Rescuing Nepalese Victims Of Human Trafficking From Haiti
By KTM Metro Reporter
October 27, 2012: a spokesman for the International Organization for Migration (IOM) said that after 11 months, it has helped to rescue two Nepalese men from the prison-like conditions in Haiti staying at the mercy of human traffickers that had promised them jobs in the United States, and send them back to Nepal.
A human smuggling network had promised these two men in the 30s legal immigration and jobs in the US for a large sum of money, and brought them to Haiti. “They were kept as virtual prisoners with little food and dirty drinking water,” the spokesman said, they took away their passports, and demanded more money.
When the two victims called their families in Nepal and asked for more cash, describing their conditions in Haiti, their loved ones contacted Nepalese police that alerted the police units of the UN Nepalese peacekeeping mission in Haiti.

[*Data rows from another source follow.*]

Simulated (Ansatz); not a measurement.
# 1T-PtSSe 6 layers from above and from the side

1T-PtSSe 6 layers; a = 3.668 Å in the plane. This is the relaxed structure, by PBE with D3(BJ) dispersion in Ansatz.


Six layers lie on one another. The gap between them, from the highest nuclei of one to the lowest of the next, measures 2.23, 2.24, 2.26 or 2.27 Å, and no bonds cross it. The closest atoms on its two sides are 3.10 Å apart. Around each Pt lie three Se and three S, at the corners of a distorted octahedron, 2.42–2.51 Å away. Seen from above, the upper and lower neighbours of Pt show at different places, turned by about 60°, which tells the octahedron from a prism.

“It was very hard finding the area, because these men were in prison. They didn’t see where they were. But finally through hard work they found them and they were rescued,” the spokesman said. IOM helped the two men return back to Nepal.
“This case confirms that Haiti is a country of origin, transit and destination for human trafficking and migrant smuggling,” IOM’s mission chief in Haiti, Gregoire Goodstein, said in a statement.